DESPITE predictions of economic doom – including occasional ones from myself – Europe's economy continues to grow. In fact, the economic growth figures just released by Eurostat give some more reasons for hope. But there are still a few problem countries, or sick men of Europe, and Finland happens to be one of them.
THE European economy grew at a slow but respectable 1.3% rate in the third quarter. The Eurozone nations lagged behind, as usual, but still grew 0.8%. This isn't much, but growth is growth. There was particular concern about the largest countries, but those worries turned out to be unfounded. Germany grew 1.2% while France, who flatlined in the spring, grew at a 0.4% rate.
THERE was plenty of good news among most of the bailout countries. Ireland contracted in the fourth quarter of 2013 but since then has had the best-performing economy in Europe. Portugal is growing at a 3.4% rate, while Spain expanded 1.6%. Greece, who had their economy contract by almost a quarter since the financial crisis, has finally returned to growth. They expanded 0.4% in the summer and 1.4% in the autumn.

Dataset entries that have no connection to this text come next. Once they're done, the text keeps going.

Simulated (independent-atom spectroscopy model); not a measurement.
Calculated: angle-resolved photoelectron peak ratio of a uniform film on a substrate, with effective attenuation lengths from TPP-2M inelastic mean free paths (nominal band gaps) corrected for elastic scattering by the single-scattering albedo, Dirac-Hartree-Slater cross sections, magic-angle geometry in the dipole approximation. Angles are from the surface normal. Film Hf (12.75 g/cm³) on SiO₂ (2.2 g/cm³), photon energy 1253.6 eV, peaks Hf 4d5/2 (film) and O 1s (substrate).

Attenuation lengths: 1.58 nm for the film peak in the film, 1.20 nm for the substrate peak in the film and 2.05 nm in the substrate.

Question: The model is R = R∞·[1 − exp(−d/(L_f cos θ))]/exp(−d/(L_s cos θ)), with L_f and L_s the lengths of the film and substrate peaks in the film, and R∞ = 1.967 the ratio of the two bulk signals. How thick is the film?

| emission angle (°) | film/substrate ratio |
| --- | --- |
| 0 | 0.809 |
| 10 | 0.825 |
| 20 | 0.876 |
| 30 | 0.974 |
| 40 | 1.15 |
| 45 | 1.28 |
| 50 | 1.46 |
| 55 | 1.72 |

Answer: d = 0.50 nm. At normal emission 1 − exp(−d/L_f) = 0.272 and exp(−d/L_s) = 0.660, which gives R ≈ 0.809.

BUT now for the bad news. Europe still has four countries in recession: Croatia, Cyprus, Italy and Finland. These are the four "sick men of Europe," and they are sick for mostly different reasons.
CROATIA has been in recession for six years, hurt by weakness in their trading partners, attempts to cut high debt levels and inefficient public companies. Cyprus is still in recession and is trying to recover from its burst financial bubble, ensuing banking crisis and enforced austerity. Italy has a large and diversified economy but domestic demand is falling.